1) Why would you want to do so
2) Looking at your code, I can see a lot of misinformation and
gotchas
3) Start with either programming in assembler or programming in C.
Calling assembler from C is something, that is rarely needed.
But calling a C function from assembler is something you will not
want to do.
4) you cannot include a C-code file into assembler. The assembler
translates assembler code. Translating C-code files is the job
of the compiler, not the assembler. The output of both independent
jobs is then linked together to form the entire executable.
5) One calls functions, not files.
Your function is named 'main', not 'test_c'
6) If you want to mix assembler with C, you have to play by the
rules. The rules are made by the compiler, not by yourself.

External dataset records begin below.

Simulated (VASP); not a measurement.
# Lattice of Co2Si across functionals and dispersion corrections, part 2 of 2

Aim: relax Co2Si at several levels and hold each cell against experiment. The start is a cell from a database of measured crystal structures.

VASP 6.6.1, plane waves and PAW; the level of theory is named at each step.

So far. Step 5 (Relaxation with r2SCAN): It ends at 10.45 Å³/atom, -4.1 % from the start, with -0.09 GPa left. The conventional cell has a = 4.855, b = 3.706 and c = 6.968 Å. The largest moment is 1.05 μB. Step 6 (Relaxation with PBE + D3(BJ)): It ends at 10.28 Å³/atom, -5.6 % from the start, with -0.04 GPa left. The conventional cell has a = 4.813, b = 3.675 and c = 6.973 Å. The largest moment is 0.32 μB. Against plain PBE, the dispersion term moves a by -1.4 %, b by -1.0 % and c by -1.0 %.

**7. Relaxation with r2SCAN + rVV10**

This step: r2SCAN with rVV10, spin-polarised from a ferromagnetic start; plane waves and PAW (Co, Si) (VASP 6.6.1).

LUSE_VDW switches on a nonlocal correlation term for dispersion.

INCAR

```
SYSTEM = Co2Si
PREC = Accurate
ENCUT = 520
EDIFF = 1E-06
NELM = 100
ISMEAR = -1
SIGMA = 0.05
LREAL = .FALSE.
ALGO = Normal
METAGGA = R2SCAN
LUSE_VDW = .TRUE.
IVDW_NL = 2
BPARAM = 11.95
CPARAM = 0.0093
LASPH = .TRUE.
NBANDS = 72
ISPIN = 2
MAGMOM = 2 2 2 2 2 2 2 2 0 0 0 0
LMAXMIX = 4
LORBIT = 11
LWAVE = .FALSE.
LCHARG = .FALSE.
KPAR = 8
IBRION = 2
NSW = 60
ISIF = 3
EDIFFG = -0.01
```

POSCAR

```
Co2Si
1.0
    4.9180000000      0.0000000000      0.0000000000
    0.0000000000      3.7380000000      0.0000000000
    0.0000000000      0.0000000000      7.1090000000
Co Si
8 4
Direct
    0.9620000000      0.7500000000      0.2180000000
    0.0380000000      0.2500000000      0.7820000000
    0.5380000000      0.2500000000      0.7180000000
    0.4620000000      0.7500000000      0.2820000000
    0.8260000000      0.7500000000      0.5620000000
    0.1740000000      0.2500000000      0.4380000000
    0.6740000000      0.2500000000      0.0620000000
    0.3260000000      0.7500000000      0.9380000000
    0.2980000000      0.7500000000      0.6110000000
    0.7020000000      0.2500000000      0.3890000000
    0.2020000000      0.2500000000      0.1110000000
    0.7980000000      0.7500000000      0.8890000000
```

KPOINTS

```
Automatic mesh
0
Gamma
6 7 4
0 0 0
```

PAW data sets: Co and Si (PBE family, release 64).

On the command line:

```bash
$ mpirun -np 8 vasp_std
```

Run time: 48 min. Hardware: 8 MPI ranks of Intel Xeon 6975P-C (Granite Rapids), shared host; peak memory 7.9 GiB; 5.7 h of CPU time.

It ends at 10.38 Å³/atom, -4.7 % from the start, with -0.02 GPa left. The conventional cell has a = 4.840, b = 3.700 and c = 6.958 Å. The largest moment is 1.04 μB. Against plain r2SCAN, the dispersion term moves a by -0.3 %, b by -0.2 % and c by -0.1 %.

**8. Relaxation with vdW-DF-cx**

So you have to take care about things like register usage and
stack calling conventions.
7) If, as a C programmer, you feel the need to do something in
assembler, step back and look again.
While there are sometimes things, that should be done in assembler
for speed reasons, those things are seldome necessary but often
show a lack of C or algorithmic knowledge. Those reasons often
circle around pushing/poping registers in ISR-functions. Other
then that, there seldom is a need for writing something in assembler
when writing C programs.
But when you do, it is most of the time: C calls assembler and
not the other way round.
8) If you feel the need, that you have to do things before main starts,
(in avr-gcc) there are documented functions you can inherit, which
are called during the C-runtime startup process and which are the
correct places you can hook into the startup process.